It is obvious that my High School English teacher would be having a fit.
Or can it be that the readership just did not want normal, nonviolent Middle Easterners?
A Saudi National that I helped to get to America to go to College told me that only about 27% of Saudi Arabians are even religious, and that up to 30% of them have huge drinking issues. He's graduated now and left to return to the KSA.
I'm 71 now and worried that my brain is shriveling up like a prune. I hope that is not true and that I get the chance to finish my last story before I go round the bend. It'll be around 200,000 words, in six or eight installments.
If someone wishes to beta read it and make suggestions, I have to warn you that I get very emotionally attached to my stories and could cry on you.
Gwen
Comments
I am more than willing to help
With not a lot on right now, I have some time to spare.

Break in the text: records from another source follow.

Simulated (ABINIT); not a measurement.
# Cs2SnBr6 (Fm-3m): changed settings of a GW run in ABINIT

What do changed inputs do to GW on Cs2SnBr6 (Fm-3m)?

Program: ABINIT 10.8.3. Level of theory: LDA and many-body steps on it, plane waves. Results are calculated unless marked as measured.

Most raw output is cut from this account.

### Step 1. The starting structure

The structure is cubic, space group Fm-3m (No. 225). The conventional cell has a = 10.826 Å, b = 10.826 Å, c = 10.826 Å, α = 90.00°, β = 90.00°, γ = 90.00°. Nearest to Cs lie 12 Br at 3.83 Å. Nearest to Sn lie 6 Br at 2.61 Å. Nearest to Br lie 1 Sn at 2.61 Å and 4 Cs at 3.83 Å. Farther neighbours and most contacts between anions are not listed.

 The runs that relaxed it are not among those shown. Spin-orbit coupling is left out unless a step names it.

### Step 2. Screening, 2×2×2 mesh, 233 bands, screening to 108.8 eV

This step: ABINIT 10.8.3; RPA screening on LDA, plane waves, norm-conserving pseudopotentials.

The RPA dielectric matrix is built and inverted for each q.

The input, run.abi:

People almost never use....
proper English in every day speech.
I think your use of English in the story's dialogue was perfect for the situation.
My teenage years were spent deep in the mountains of Appalachia (where my family is originally from). Someone not from that area could easily think they speak a completely different language in those mountains. Kathleen Moorehouse did a wonderful job of writing her book, "Rain on the Just" 1936 Pulitzer prize nominee, using the dialect of those that lived in Appalachia in her book.
Anyone want to guess which book beat her out of that prize?
We the willing, led by the unsure. Have been doing so much with so little for so long,
We are now qualified to do anything with nothing.
One assumes...
That you are speaking of Honey in the Horn?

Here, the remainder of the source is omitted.